Dismissed felonies, Saban’s possible next thing: Down in Alabama

Hanceville police update

Back in March, the Hanceville Police Department was disbanded by the city. A grand jury found the department had a “culture of corruption.” The police chief, four officers and an officer’s wife were arrested.

Cullman County DA Champ Crocker said that an audit of the department’s evidence locker showed that evidence was missing. Allegations against those arrested include on-duty drug injections, misuse of criminal databases and distribution of controlled substances.

Which raised the question … what about the cases involving all this allegedly compromised evidence?

AL.com’s Patrick Darrington reports that the same grand jury that handed down the indictments reconvened last month and voted to dismiss 58 felony cases.

Crocker said 249 packages of evidence (out of 650 filed by the department) had no associated case number. He said 30 of the 96 guns in the evidence room were undocumented. He said that 78 evidence bags had been torn open and that pills, meth, cocaine and a pistol were missing.

Hanceville Mayor Jim Sawyer has said that the city will rebuild the police department “from the ground up,” and the city council has voted to begin that process.

Presidential work

Former Alabama football coach and current ESPN analyst Nick Saban just might play a role in the new presidential commission on college athletics, reports AL.com’s William Thornton.

Yahoo! Sports reported that President Trump’s commission will study the transfer portal, payments to players, employment status, revenue sharing, Title IX, TV contracts, conference alignments and maybe more.

Watch for a possible presidential executive order soon.

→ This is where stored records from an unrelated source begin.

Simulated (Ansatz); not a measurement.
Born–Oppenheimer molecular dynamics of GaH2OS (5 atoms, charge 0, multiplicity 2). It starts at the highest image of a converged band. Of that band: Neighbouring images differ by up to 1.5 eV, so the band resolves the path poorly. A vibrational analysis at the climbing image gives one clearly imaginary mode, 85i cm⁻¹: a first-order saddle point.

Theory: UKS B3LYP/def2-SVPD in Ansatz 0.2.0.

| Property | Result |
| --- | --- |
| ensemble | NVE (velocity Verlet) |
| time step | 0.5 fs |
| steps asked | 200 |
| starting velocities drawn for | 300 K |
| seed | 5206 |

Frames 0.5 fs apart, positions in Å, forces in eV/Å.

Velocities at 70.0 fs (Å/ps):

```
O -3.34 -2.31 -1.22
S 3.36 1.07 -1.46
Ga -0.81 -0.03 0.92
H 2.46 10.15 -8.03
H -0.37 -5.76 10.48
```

Last week the Wall Street Journal reported that Trump and Saban met last week, and since then the president has been considering such an executive order.

Less money for Sidewalk

The executive director of the Sidewalk Film Center & Cinema said this year’s Sidewalk Film Festival is still on after a $25,000 federal grant was pulled, reports AL.com’s Mary Colurso.

Chloe Cook said Sidewalk’s grant had been approved by this past fall and then in January the NEA gave Sidewalk permission to announce the grant.

But on May 2, an email notice went out from the NEA saying funds were being terminated. Those emails came a few hours after President Trump proposed eliminating the NEA in the next budget.

The film festival has a budget of $400,000, and Sidewalk has an overall budget of around $1.5 million.

This year’s festival is planned for Aug. 18-24. It includes screenings of a couple hundred movies, panel discussions and workshops.

Cook said the Sidewalk folks will be looking at ways to replace that $25,000 or find ways to trim costs.

Goat Hill roundup

Only one day’s left in the 2025 Alabama Legislative session, folks. Here’s a rundown of some of the recent flurry of activity from Goat Hill:

  • First, corrections on yesterday’s story about hemp-derived products such as beverages containing THC. Only retailers will be licensed by the ABC board, not manufacturers or wholesalers, and their tax rate will be 10%, not 7%. We didn’t get into this next part, but only the THC/CBD beverages can be sold in grocery stores (not gummies or other products). These were all changes that were made to the bill on its way to final approval Tuesday.
  • The FOCUS Act has passed both houses of the Legislature and awaits the governor’s pen. This is the bill that’ll ban the use of cellphones in public-school classrooms.
  • A bill to make Juneteenth a state holiday is headed to the governor’s desk. It’s been a federal holiday since 2021, and Gov. Kay Ivey has declared each June 19 to be recognized also by the state, but this bill will make it more permanent.
  • Gov. Ivey has already signed a law to take the Birmingham Water Works board in a more regional direction, allowing suburban areas to have more power over the utility. Going forward, only two of the seven members on the board will be from Birmingham; previously the city controlled six of nine seats. A district judge earlier this week turned down the city’s request for a restraining order to keep Ivey from signing the bill.
  • And the governor also signed a measure allowing the Alabama Farmers Federation to offer a health-care plan not subject to the same regulations as health-insurance programs.

More Alabama News

By the Numbers

18

That’s how many people authorities accuse Damien McDaniel of killing in just over a year.

Born on This Date

In 1783, Alabama’s second governor Thomas Bibb. He was the brother of Alabama’s first governor, William Bibb. Thomas finished William’s term of office after William was thrown from a horse and died.

In 1940, singer/songwriter and keyboardist and, for a while, the Beach girl in the Beach Boys band Toni Tennille of Montgomery. You might know her best as one-half of Captain & Tennille.